However, however, however. I woke up singing a different tune today. Because in that year since we’ve been engaged, our lives have changed, our ideas have changed, and our taste in weddings has (so drastically) changed.



These photos are from this website, which I covet for cool pick-me-ups. This post actually made me want to bust out the Dr. Martens boots again, srsly.
Can you even believe I went to like every single bridal expo in the Chicagoland vicinity when we first got engaged regardless of whether or not they had free drinks and things I actually wanted to see?! I know…shocking. And they were those big-box “Leave us your e-mail address so we can send you tons of SPAM” sorts of expos that boasted one limo service after another and super bland photography companies that crank out 5,000 weddings a year.
Thankfully, I got tired of that really quickly.
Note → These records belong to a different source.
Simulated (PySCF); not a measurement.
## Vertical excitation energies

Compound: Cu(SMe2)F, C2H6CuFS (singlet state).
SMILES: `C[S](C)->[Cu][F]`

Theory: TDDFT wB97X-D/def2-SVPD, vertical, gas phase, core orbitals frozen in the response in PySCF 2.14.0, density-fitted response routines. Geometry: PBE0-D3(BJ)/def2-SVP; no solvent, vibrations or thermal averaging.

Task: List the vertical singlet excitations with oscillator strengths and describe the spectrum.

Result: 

But along with our excitement about being newly engaged and planning a wedding, we started scouting vendors and scooping them up for fear our date—a Saturday in June—would be booked solid by all we encountered. And without doing as much comparison as we really should have, we completely and utterly made some wrong decisions.
Shame on us. Ugh.
Do we have regrets? Definitely. Did we go through a phase of talking about it on a daily basis and screaming about our mistakes and wishing we hadn’t been so quick in choosing someone before we looked around for a few months? YES.
So, brides- and grooms-to-be who are planning during a long engagement, learn from our huge mistake and follow this handy-dandy advice:
1. Do not book vendors without thoroughly researching their competition and their competition’s prices. Check out review sites and read every single review from actual clients. Stalk their website and blog like a crazyperson and get a feel for their work—and them.
2. If possible, try not to make huge, important decisions based on what you like right at this moment. Odds are within the next year or months, your taste will change. Tear your eyes away from the “All Wedding Inspiration, All the Time” blogs and think about what matters to you…not the trends you’re seeing on unrealistic sites.
3. And if you, like us, have made a decision you are now regretting, you have two options: Suck it up, or lose your deposit and do something about it. Not wanting to say goodbye to the money? Then deal with it. Stop whining about doing things differently and focus on the importance of the wedding itself: A celebration of two people coming together and dancing, laughing, partying, and loving. Maybe right now your wedding aesthetic is “ruined,” but will it even matter in the long run? Believe it or not, the wedding is more than details, friends.
Number three took a looooong time for us to accept, believe me. And you know what? Sometimes we still just smack our heads and wallow in regret. But you know what else? It’s worthless. And time consuming, when we really should be figuring out other important things, like where is the ceremony even going to take place and who the heck is going to officiate?!
Anybody else out there feeling our pain? Did you jump into wedding planning without doing your homework? Are your heads sore from smacking them, too? Let’s chat about long engagements.